Bonnybridge is quite an unremarkable village in Scotland, a settlement with a population of just 6,000, its closest large town that of Falkirk.

Its high street could be found anywhere in Britain, complete with an Indian restaurant, a Chinese takeaway, a Dominos, a Tesco Express and a Co-op.

There truly isn’t anything overtly special about Bonnybridge apart from the fact that it averages around 300 UFO sightings every year.

This is more than anywhere else on the planet and has led to the area being referred to as ‘The Falkirk Triangle’, a nod to the ever-mysterious Bermuda Triangle thousands of miles away in the North Atlantic Ocean.

The widespread sightings began in the 1990s, and ever since, Bonnybridge has been plagued by a fear of the unknown.

In 1992, James Walker, a local businessman, stopped his car on a country road after spotting an object that resembled a shining star blocking his way but soon sped off.

A media frenzy ensued, and Bonnybridge was flooded with TV crews from around the country filming news pieces and documentaries.

Another sighting came just a few months later when the Sloggett family were out for an evening walk from Hallglen to Bonnybridge.

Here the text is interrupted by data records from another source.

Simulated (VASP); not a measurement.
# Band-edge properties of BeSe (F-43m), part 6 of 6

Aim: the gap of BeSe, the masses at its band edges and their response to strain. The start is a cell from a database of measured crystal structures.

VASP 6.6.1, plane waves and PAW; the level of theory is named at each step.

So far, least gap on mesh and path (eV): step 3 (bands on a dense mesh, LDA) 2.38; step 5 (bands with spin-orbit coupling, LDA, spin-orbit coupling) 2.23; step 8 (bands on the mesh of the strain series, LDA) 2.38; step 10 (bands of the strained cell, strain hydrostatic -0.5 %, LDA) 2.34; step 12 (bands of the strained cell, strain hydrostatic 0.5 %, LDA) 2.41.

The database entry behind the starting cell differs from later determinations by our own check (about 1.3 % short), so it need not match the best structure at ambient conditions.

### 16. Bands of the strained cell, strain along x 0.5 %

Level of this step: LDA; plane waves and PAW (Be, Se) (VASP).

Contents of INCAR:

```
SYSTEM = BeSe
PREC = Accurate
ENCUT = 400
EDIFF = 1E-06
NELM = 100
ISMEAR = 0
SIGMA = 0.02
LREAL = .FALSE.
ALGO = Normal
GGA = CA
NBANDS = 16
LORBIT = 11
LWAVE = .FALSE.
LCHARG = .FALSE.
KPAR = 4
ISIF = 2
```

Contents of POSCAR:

Steven Sloggett, the father, pointed out a “blue basketball-sized light” in the sky that was making a strange noise, and which quickly “swooped down and landed in a nearby field”, after which the door to the craft is said to have opened.

Malcolm Robinson, a paranormal researcher co-authoring a book about Bonnybridge, told The Mirror about the spine-tingling encounter: “As the family ran at a furious pace down the road, a blinding intense light shone out at them through a grouped range of trees.”